Atheist and college teacher Abhijit Deshpande at the Turabul Haq Dargah Sufi shrine in Parbhani, Maharashtra, last September. Photo by Priyadarshini Sen

NEW DELHI, India (RNS) — Mangala, a laboratory manager from Maharashtra, India, was 19 years old in December 1992, when she joined thousands of fellow Hindu zealots in chanting fiery slogans as they tore down the Babri Masjid, a 16th-century, three-domed mosque in Ayodhya, in northern India.

The crowd set upon the mosque with hammers, pickaxes and shovels before mounting barricades and swarming inside. Mangala, wearing a saffron scarf to indicate her Hindu allegiance, slammed her fist against a wall of the mosque and shouted, “My blood is boiling.”

Mangala felt proud, even “electrified” to be part of a “historic demolition” taking place on the ground considered by many Hindus as the birthplace of Rama, one of their faith’s most exalted deities. The Hindu nationalist crowd had consummated a six-year campaign already championed by the Bharatiya Janata Party, which now rules India, to demolish the mosque and replace it with a temple to Rama.

Thirty years later, Mangala, who calls herself a humanist, said, “I feel ashamed to say I was part of this. In a way I feel responsible for the damage and divisions across India that followed.”

The Babri Mosque’s demolition led to widespread rioting across India. More than 2,000 people were killed, most of them Muslims. India’s tradition of secular, tolerant politics was dealt a hard blow. The Hindu nationalist political movement, meanwhile, got a jump start.

“This was part of a strategy worked out by Hindu supremacists to gain political power,” said Mangala. “If you have to build a temple, why do you need to demolish a mosque for that?”

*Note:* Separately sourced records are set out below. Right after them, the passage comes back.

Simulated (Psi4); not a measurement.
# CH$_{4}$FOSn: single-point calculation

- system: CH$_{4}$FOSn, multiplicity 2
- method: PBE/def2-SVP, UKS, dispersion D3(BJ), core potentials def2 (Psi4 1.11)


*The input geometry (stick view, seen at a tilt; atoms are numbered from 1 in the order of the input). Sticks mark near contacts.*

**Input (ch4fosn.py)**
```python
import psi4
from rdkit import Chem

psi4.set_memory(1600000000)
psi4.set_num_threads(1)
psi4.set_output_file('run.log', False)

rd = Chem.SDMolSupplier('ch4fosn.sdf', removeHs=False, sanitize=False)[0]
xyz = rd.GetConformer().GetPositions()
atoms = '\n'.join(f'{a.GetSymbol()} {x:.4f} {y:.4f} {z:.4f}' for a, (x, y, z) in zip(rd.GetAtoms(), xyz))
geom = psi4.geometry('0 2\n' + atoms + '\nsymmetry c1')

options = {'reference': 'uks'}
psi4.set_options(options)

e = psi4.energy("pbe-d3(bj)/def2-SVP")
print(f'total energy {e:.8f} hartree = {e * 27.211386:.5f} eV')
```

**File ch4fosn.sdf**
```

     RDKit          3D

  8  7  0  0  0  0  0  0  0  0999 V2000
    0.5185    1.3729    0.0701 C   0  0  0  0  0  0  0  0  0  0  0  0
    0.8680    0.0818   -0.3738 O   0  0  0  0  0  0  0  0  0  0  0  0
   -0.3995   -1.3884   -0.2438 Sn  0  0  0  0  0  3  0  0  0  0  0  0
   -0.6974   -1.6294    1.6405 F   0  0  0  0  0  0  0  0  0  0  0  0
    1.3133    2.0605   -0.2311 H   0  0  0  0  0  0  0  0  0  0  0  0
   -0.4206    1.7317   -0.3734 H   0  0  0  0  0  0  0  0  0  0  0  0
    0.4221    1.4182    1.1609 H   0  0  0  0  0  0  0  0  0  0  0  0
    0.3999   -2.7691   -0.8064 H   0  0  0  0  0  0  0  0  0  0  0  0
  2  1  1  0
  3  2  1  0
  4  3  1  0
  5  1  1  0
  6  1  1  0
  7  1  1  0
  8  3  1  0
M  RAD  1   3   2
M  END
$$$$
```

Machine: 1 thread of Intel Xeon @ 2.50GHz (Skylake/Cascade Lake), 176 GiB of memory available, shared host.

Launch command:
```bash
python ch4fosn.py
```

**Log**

Looking back, Mangala said, “Thousands of us were hypnotized by the dream of a pure Hindu nation fueled by nationalist leaders. We believed Lord Ram would make our mission successful.”

The seeds of religious extremism were planted in Mangala as a young teenager, when she joined the Rashtra Sevika Samiti, the women’s wing of the Rashtriya Swayamsevak Sangh, a Hindu nationalist paramilitary voluntary organization and the ideological parent of BJP.